India’s expansion of natural gas is being held back by a lack of pipelines to deliver the fuel and high prices that make it uncompetitive against cheaper energy sources like coal and renewables. According to the authors of the newly released report, these infrastructure gaps and economic challenges have resulted in most of the country’s existing import facilities sitting idle for much of the year.
The report finds that “a lack of pipeline infrastructure has been a bottleneck for gas demand growth in India, along with costs and regulatory and policy factors.” Furthermore, the authors observe that “gas use is cost prohibitive in the power sector compared to coal and renewable power — which now accounts for 40% of installed capacity in India.”
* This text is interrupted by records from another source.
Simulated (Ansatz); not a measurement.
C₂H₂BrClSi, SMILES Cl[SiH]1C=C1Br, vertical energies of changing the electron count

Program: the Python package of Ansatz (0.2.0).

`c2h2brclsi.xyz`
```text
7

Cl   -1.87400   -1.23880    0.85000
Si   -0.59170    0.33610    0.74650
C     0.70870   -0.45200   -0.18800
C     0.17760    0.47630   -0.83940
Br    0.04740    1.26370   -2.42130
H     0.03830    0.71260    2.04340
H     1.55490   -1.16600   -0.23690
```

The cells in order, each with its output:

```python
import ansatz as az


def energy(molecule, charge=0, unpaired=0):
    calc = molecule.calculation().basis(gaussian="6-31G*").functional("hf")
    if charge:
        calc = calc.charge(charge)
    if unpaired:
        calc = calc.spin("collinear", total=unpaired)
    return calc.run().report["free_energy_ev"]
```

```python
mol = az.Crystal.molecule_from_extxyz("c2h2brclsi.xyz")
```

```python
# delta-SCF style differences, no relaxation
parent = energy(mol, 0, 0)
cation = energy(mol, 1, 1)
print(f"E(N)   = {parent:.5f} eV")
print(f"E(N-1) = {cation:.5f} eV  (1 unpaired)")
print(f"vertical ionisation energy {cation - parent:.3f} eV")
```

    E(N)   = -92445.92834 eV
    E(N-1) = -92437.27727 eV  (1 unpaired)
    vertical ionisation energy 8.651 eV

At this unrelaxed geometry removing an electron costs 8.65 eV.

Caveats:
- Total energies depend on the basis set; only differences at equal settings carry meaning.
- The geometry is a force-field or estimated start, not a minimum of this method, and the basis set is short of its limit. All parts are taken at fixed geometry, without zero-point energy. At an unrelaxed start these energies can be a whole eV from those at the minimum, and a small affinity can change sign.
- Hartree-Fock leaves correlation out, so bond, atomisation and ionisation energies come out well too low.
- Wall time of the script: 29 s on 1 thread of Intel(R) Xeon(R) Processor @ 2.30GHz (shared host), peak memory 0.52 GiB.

Essentially, India lacks the physical network of pipes needed to move gas from ports to the industrial hubs and cities where it is consumed. Even if the pipes existed, the high price of imported gas makes it a poor financial choice for generating electricity when compared to the country’s massive domestic coal reserves and its rapidly growing solar and wind sectors. This price gap is so significant that most of India’s current gas import terminals are being used at less than half of their actual capacity.
The briefing ‘Southern Asia’s gas plans may be overblown’ was released by Global Energy Monitor in March 2026. Prepared by authors Robert Rozansky and Julie Joly, the report analyzes how geopolitical shocks and falling renewable costs are undermining ambitious gas infrastructure projects across India, Pakistan, and Bangladesh.